Why USD slumps while EUR and GBP jump

Both the euro and the pound sterling have skyrocketed to one-year highs after it became known that US inflation sharply slowed down last month, giving new hope that the Federal Reserve will soon be able to end the most aggressive monetary tightening in decades. Such prospects are bearish for the US dollar.

According to the report, the consumer price index rose only by 3% last month from a year ago. The CPI edged up by 0.2% in June on month. All this turned out to be much lower than economists' forecasts. The core CPI, excluding food and energy prices, grew by 0.2% from the previous month. In annual terms, prices increased by only 4.8%, the lowest rate since the end of 2021.

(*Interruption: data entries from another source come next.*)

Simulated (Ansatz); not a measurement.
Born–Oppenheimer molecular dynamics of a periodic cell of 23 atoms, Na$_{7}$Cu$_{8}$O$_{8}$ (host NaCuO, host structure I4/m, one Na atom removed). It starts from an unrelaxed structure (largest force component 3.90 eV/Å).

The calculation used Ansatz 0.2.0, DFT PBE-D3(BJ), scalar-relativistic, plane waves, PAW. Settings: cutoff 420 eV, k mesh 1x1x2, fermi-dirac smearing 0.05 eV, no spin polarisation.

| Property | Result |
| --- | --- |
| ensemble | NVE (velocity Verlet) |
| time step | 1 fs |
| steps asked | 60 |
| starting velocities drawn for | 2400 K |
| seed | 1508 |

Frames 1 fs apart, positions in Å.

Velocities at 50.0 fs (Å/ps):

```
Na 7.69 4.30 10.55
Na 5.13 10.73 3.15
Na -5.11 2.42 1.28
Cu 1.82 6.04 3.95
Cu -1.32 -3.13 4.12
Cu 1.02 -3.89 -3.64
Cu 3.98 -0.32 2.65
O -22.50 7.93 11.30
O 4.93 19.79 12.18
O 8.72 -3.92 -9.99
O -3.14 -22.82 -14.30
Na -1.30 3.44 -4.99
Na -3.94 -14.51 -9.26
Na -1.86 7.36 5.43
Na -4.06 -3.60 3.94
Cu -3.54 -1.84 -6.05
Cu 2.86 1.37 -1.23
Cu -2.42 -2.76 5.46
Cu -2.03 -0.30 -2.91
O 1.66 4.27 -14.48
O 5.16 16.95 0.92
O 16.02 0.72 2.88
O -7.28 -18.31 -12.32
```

Despite all this, the figures are still well above the Fed's target level. Against this backdrop, Treasury yields plummeted, stocks went up, and the US dollar fell against the euro and the British pound. Chances of another Fed rate hike after the July meeting have dropped sharply below 50%.

As noted in the report, a key reason for the overall slowdown is that the latest data is compared to June 2022, when soaring energy prices pushed inflation up to a four-decade high. Today, investors will get to know producer prices, so let's see what changes await us there. The report also highlights the progress in bringing down inflationary pressure. These dynamics for us as traders are much more important than the indicators themselves, as we make decisions based on them. But, as I noted above, price pressure is still well above the Fed's target. This will assure Fed's policymakers to go ahead raising interest rates at the meeting on July 25-26.

Now officials have all the data at their disposal, from retail sales and the labor market to headline and core consumer price index. Producer price data will also be released today. On the basis of this data, I will build my forecast regarding the future of monetary policy. Importantly, the forecast will most likely be revised not in favor of the US dollar.

The report also showed that the key services category, excluding housing and energy, which Fed officials closely monitor when assessing inflation's path, changed little in June from the previous month. Compared to last year, the CPI slowed to 4%, which is also the smallest increase since the end of 2021. While energy prices rose, including gasoline and electricity, used cars fell in price for the first time in three months. Housing spending, which is the largest component of services and accounts for about a third of the overall consumer price index, rose by 0.4%. Fed officials are also worried about commodity prices, which were a disinflationary factor last year but have shown signs of strengthening in recent months. With the exception of food and energy, commodity prices fell for the first time in 2023.

In any case, waning inflationary pressure is clearly boosting the demand for risky assets, as the likelihood of a softer approach from the Federal Reserve intersects with the hawkish policies of the European Central Bank and the Bank of England, bringing an advantage to the euro and the British pound.

As for the technical picture of EUR/USD, if the buyers want to maintain control, they need to climb above 1.1175 and consolidate there. This will allow getting out to 1.1230. Already from this level, it is possible to climb to 1.1270, but it will be quite problematic to do it without strong statistics on the eurozone. In case the trading instrument goes down, I expect some serious actions on the part of large buyers only in the area of 1.1130. If no one is there, it would be a good idea to wait for the 1.1090 low to add more long positions or go long from 1.1060.

Let's discuss the technical picture of GBP/USD. The demand for the pound remains quite strong, which indicates that the bull market is underway. We will be able to bet on GBP's growth after the bulls take control over 1.3040 as the break of this level will reinforce hopes for a further recovery to the area of 1.3070, after which it will be possible to talk about a sharper upward move of the pound to the area of 1.3100. If GBP/USD falls, the bears will try to take control over 1.2990. If they succeed, a break of this range would hurt the bulls' positions and push GBP/USD down to a low of 1.2945. A lower fall to 1.2900 will follow.